Albany is a 400-year old city with many fascinating tales of historical legends, infamous bootleggers, literary luminaries, and other "famous faces" walking the streets. Keep reading for exciting stories about the time that these "famous faces" spent in Albany. We will also highlight local spots related to these figures that you can still visit today.
Did you know that the 16th President of the United States visited New York's Capital City? He made quite an entrance! Upon entering Albany on a train named Erastus Corning Jr., a signal was flashed to the Dudley Observatory. That signal fired off a twenty one gun salute, signifying that President-Elect Lincoln had entered the city. Abraham Lincoln had stopped in Albany on the way to Washington, D.C. for his inauguration! Keep reading to discover local sites in Albany with ties to the 16th President and plan your own Lincoln-inspired exploration today!

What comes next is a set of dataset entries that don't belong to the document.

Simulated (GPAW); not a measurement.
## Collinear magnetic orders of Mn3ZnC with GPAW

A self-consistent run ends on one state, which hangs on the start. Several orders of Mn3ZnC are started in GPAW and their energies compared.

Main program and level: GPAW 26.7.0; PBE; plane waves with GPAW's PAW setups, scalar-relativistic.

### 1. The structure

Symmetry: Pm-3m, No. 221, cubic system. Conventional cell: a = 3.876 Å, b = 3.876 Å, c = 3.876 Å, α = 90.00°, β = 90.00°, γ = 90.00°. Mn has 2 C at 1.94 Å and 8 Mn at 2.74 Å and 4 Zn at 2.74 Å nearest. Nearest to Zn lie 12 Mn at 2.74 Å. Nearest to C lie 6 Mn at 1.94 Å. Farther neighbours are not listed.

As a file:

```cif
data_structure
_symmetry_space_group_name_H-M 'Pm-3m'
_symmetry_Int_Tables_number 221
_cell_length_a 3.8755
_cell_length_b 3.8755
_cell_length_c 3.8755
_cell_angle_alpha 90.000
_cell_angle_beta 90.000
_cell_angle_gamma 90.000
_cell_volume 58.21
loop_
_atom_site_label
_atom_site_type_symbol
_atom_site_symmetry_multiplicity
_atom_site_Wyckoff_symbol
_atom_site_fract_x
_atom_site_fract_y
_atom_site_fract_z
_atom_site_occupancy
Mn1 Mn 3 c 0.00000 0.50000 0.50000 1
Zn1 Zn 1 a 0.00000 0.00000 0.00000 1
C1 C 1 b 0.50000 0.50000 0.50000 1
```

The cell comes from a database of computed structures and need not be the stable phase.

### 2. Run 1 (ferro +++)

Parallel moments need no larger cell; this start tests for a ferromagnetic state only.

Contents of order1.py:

Abraham Lincoln was a well-practiced lawyer with a passion for books. Channel his love of reading and visit the New York State Museum, Library & Archives, housed in the Cultural Education Center. The NYS Archives holds a preliminary version of the Emancipation Proclamation penned by Lincoln himself. That copy of the Emancipation Proclamation is the only surviving version handwritten by Lincoln. Unfortunately, the other final draft burned in the Chicago Fire of 1871. While the document is currently not on display, there are plenty of other interesting documents to peruse!
Jack's Oyster House
The 16th President of the United States’ had a passion for food, specifically oysters! Lincoln loved oysters so much that they were featured in a political cartoon for the 1860 presidential campaign featuring himself and his two rival candidates, Stephen Douglas and John Breckinridge. Jack's Oyster House has been a staple of downtown Albany since 1913. While Lincoln did not have the pleasure of dining there, visitors nowadays can enjoy an unforgettable, timeless meal at the legendary restaurant. Don't forget to order the oysters!
Lincoln visit Albany twice. The first time was as a part of his pre-inaugural tour and the second time was posthumously. After his assassination, a special funeral train retraced most of the route the president-elect made on the way to his inauguration - including a stop at the New York State Capitol. If you explore the New York State Capitol on a free tour today, you might just catch a glimpse of Lincoln! He is one of the hundreds of faces carved into the Million Dollar Staircase. The tour also includes a stop through the Assembly Chamber, where an old clock sits. This clock was present when Lincoln spoke in the Chamber, as well as when he was brought through for his funeral tour. The building has quite a story to tell, and taking one of the free guided tours is a great way to discover part of Albany’s storied past!
It is infamously known that Abraham Lincoln was a fan of the performing arts, an interest which led to his assassination at the hands of John Wilkes Booth. If you are visiting Albany, check out the local performing arts scene! Capital Repertory Theatre, known locally as theREP, has been an outlet for creativity in Albany for more than thirty years, and remains one of the best venues to see a show today.
Did you know that at one point, John Wilkes Booth and Abraham Lincoln were both in Albany at the same time, staying at hotels only blocks away from each other? Booth was performing in a local performance of The Apostate at Gayety Theater while Lincoln was staying in Albany on the way to his inauguration. The Fairfield Inn & Suites Albany Downtown is located only blocks away from where both Lincoln and Booth stayed in Albany. This hotel is as close as you can get to staying where Lincoln and Booth stayed in Albany.